Power's smug look of triumph after their vows when he reminds both Jack and Belle that a wife can't testify against her husband in court is too much for his brother. Belle flees her wedding and the two men commence a knock-down drag-out fight in the mayor's office that ends with Dion on the carpet.
At this point the film shows us how the feud between the brothers led to the destruction of their city. Back home Ma O'Leary is helping her cow Daisy nurse a new calf, but rushes away when she hears about their fight, leaving a lit oil lantern that the skittish bovine knocks over, starting the catastrophic disaster.
This would all be news to Roswell B. Mason, the former railway engineer who was mayor of Chicago when the 1871 fire started, though he really was elected on a reform ticket – the last major of the city who wasn't a member of either major political party. (Before winning office he was one of the engineers who worked on the project that reversed the direction of the Chicago River.)
And the real name of Mrs. O'Leary wasn't Molly but Catherine; her husband's name was Patrick but he was still alive when the fire started, and they did have three children. One of them, Jim, would become a saloonkeeper by the Stockyards with connections to Chicago's political establishment, though he was only two at the time of the fire. And the real Mrs. O'Leary ran a dairy, not a laundry.
We see Jack in the bell tower of the city courthouse where firewatchers had spotted the start of the blaze (though they got its location wrong, and firefighters didn't arrive on DeKoven Street until the fire was well out of control). In the tower with him is Gen. Philip Sheridan (Sidney Blackmere), the Civil War hero who was really in Chicago when the fire started, and just as in real life he suggests containing the blaze by demolishing buildings to create a firebreak.
The old courthouse was one of the hundreds of buildings lost to the fire; witnesses recall its great bell falling to the ground with a clang that was heard for miles. But the amazing thing is that conflagrations like the Great Chicago Fire were regular disasters in cities throughout the 19th and into the early 20th century.
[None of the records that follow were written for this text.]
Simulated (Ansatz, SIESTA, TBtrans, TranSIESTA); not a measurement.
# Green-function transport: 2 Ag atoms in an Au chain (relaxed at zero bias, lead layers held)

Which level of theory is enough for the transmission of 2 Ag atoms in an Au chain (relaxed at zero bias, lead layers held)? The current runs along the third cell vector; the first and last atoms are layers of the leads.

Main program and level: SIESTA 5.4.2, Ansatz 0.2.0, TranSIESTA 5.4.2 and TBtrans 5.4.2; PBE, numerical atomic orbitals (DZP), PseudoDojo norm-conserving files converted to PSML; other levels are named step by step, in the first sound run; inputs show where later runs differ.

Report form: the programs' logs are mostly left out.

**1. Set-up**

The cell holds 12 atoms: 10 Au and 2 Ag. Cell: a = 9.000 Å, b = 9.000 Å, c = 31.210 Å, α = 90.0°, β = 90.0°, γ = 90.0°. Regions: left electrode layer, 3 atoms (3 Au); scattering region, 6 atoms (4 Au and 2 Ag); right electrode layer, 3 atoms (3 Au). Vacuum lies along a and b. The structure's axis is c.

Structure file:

Thanks to wooden construction, tarred roofs, primitive infrastructure and fire departments that were too understaffed and poorly equipped to deal with fires that quickly consumed block after block, the downtowns of cities like New York, Charleston, Pittsburgh, St. Louis, Albany, Toronto, San Francisco, Montreal, Portland, Quebec City, Boston, Calgary, Vancouver, Seattle, Spokane, El Paso, Jacksonville, Baltimore, Atlanta and Houston would have at least one disastrous fire before the end of World War One. In 1871 alone fires would destroy not just Chicago but nearby towns in Illinois and Michigan.
Until the last third of the picture you might have assumed that In Old Chicago was a bit of a musical and a bit of a drama with liberal comic touches. But as soon as Daisy kicks over the lantern we're reminded that the film is known primarily as a disaster film, made in the shadow of MGM's San Francisco (1936).
Director Henry King was the epitome of a journeyman, but he delivers the horror and terror of the disaster magnificently; the blaze roars across the quickly built, pine-framed shanties into the downtown, where it settles onto the tar roofs of buildings made of brick and stone. The heat from the actual fire was so intense that limestone cladding on banks and offices seemed to melt into the street, and King fills the screen with flames, smoke and noise.
One of his finest touches is the din produced by the steam whistles on the coal boilers used to pump water by firefighters. They create a cacophony all over the blazing city that would have been remembered by anyone in the audience old enough to remember horsedrawn fire engines.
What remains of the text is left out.